Imagine you’ve just bought a new or used car after months of researching, test-driving, and searching online.
It has all the bells and whistles you want: heated seats, Apple CarPlay connectivity, and even hands-free driving capabilities. You stretched your budget a little to get the one you loved, but now you’ve got years of enjoyment ahead of you in your sweet new ride.
And then the subscriptions start.
Those cozy heated seats? $20 a month. Wireless smartphone capabilities? That’ll be an extra $15 a month – or maybe a cool $150 a year. Hands-free driving on the highway? Better budget $100 a month for that one.
Welcome to the new era of connected cars.
While automakers have just scratched the surface in terms of offering features on a subscription basis, the ability to remotely turn on and off a wide variety of amenities and services on cars has brands salivating over the profits they could make.
That’s because the connected car is essentially an unlimited source of future income for automakers. No longer are they limited to just what the automaker can sell on the vehicle when it’s sold new – once – to the first owner. Now they can look forward to revenue from all of the car’s future owners for its lifetime.

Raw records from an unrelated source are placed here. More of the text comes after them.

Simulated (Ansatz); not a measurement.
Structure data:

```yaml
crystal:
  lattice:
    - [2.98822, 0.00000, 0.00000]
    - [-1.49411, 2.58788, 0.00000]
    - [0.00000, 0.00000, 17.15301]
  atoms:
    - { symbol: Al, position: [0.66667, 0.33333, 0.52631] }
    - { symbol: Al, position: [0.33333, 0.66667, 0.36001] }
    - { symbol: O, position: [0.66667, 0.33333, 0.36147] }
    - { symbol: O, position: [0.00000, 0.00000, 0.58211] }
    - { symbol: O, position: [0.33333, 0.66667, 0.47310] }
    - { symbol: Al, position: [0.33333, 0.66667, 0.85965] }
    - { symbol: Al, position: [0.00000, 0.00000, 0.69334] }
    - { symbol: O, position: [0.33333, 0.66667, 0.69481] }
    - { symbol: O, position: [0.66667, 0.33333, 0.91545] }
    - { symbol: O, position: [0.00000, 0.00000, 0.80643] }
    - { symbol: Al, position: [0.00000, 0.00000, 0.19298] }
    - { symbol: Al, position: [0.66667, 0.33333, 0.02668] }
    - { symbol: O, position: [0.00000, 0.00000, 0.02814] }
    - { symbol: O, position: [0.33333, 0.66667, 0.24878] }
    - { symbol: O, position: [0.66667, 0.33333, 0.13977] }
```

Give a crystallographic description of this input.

Just how much money is at stake? Billions (yes, with a B).
Brands like General Motors (Chevy, Buick, Cadillac) and Stelantis (Jeep, Ram, Chrysler, Dodge, Fiat) have said that by 2030, they expect to generate as much as $23 billion and $25 billion, respectively, from subscription-based software and services.
Volvo, Volkswagen Group (VW, Porsche, Audi), BMW, Ford, and Tesla have all rolled out fee-based services in various global markets, including the U.S.
And it’s widely expected that the potential money left on the table will be too great for all other automakers to pass up.
But this enthusiasm for a lucrative new source of cash ignores one crucial element.
Consumers hate the idea.
In February of this year, Autolist.com polled more than 1,200 current car shoppers and asked them about their attitudes toward subscription-based features.
The results were clear: 69% of consumers preferred to pay up-front for features and services rather than subscribe; just seven percent said they were open to subscribing.
Moreover, Autolist found that higher-earning households are less open to subscription-based features than households with lower incomes. By the numbers, 83% of respondents in households making more than $150,000 a year said they were against this approach; meanwhile, 57% of households earning less than $30,000 a year said they were against subscriptions.
That’s an important distinction.
Brands that have been most eager to adopt this subscription strategy have been luxury brands that count higher-earning households as their core customer base.
And, the very types of features that automakers are looking to put behind subscription paywalls are the kinds that are often on the higher-end trims of a particular model, which bring in more profits per vehicle than the more stripped-down base trim.
Thus, automakers diving head-first into subscription-based features risk alienating their most profitable and subscription-averse customers.
Autolist’s survey did uncover some bright spots for brands with subscription-based dollar signs in their eyes, however.
For one, the younger the car shopper, the more open they were to fee-based features.
Just 42% of Gen Z consumers told Autolist they were opposed to this pricing model; that compares to 78% of baby boomers who said they opposed subscriptions. This means that as the pool of Gen Z shoppers in the market grows, so too will the number of potential customers for subscriptions.
This greater openness by younger shoppers makes sense, given that this is a generation for whom subscriptions are a very normal and common way to consume something, as opposed to older buyers for whom tangible ownership is expected.
And not all subscription features are created equal in the eyes of consumers, Autolist found.
When we broke down the type of feature into five buckets, we found distinct differences in how willing people were to subscribe to one type versus another.
You can find all the details here, but the short version is that things like heated seats or additional horsepower are seen by consumers as tangible elements of a vehicle – no amount of connectivity should add or remove them.
So they were far less willing to subscribe to those types of options; when it comes to in-car streaming entertainment, hands-free driving capabilities, or services like real-time traffic updates, there are signs that consumers might consider opening their wallets on a monthly or annual basis to use them.
Nevertheless, automakers have a long way to go to convince shoppers that subscribing to a feature is the best way to access it.
If more than two-thirds of consumers reject something, it’s a pretty compelling case for automakers to moderate their approach here.
With subscriptions inundating so many other aspects of our lives (entertainment, meals, clothes, etc.), cars – and the features they come with – seemed like the last bastion of actually owning something permanent without being nickel-and-dimed.